The Cadillac XLR is a luxury roadster that was marketed by Cadillac, assembled in Bowling Green, Kentucky. Intended to be Cadillac's flagship sports car, the XLR was based on the Chevrolet Corvette's Y platform. The XLR featured its own unique styling, interior, and suspension, and power-retractable aluminum hardtop, along with the Cadillac Northstar engine. The XLR ended production after the 2009 model year.
The car was based on the all-new Chevrolet Corvette (C6). Cadillac introduced the XLR at the 2003 Detroit Motor Show and began production in the 2004 model year — foreshadowed by the Evoq concept vehicle.
It was the first production Cadillac with radar Adaptive cruise control (ACC)

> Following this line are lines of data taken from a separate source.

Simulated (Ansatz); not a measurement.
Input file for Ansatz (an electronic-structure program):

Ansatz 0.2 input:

The XLR features as standard equipment heated and cooled leather seats, wood interior trim, remote keyless access, 18inch alloy wheels, side airbags as well as a navigation, audio, and DVD system sharing a 7-inch dashboard screen. The retractable hardtop itself is constructed of aluminum, requires 6'-10½" of vertical clearance during retraction, and is manufactured by a supplier joint venture between Mercedes-Benz and Porsche.
The engine is Cadillac's 4.6L Northstar tuned for 320hp (238.6kW; 324.4PS), mated as of the 2007 model year to a 6-speed automatic transmission.
The XLR was the second roadster offered by Cadillac in recent years. The first was the Cadillac Allanté, produced from 1987 to 1993.
The XLR was nominated for the North American Car of the Year award for 2004.The XLR replaced the Allante.